We summarize the work discussed about machine-learning-based expert finding methods in Table 2 below.

Table 2 Summary of the existing machine learning-based expert finding methods

4 Comparison of approaches

This section provides the advantages and disadvantages of both graph-based and machine-learning algorithms in addressing the problem of this study, whether in the enterprise or the online environment.

4.1 Comparison of approaches based on domain

Based on where the task of EF is applied, EF methods are classified into two domains: enterprise (or organization) and online community.

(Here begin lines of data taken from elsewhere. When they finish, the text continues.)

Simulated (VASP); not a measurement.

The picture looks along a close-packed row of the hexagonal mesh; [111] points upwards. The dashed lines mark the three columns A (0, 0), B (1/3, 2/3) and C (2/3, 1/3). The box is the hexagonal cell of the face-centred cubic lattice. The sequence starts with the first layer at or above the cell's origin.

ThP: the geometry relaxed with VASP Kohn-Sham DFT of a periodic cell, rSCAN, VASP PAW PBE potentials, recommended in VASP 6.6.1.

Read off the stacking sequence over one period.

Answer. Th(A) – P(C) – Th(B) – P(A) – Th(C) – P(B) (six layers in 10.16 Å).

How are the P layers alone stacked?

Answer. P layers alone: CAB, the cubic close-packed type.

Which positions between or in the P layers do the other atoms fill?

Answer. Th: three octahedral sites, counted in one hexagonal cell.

  • Enterprise In the enterprise corporation, there are three main types of information sources that can be utilized to extract evidence of expertise: self-disclosed information, documents, and social networks.

  1. 1.

    Potential experts may be required to disclose their expertise area on their personal Webpage, yellow pages, and directory listings of experts or by filling out questionnaires. However, Since manually building a one’s profile in the enterprise is a time-consuming task and the profile is unlikely to remains as is, it is inevitable that we consult other sources of expertise indicators besides self-disclosed information (Wang et al. 2013).

  2. 2.

    Document-based EF methods typically use text-mining techniques to capture the author’s expertise (Wang et al. 2013). Some issues are associated with using enterprise documents for deriving expertise. For example, in most cases, a candidate’s expertise is not fully documented in the organization and only parts of a document are related to the candidate whom it mentions (Fu et al. 2007a, b). Another issue is that documents cannot be used to measure a candidate’s importance or influence in the social network that the candidate belongs to (Wang et al. 2013). As such, and to better to describe the knowledge of a particular candidate, it is important to use other sources of expert evidence in representing the expertise. The social influence of people plays a major role in the perception of their expertise.

  3. 3.

    To summarize, we can say that expertise indicators that are based on self-disclosed information are time-consuming and difficult to keep up-to-date. On the other hand, expertise indicators that use documents and social influence are both important sources for automated EF systems.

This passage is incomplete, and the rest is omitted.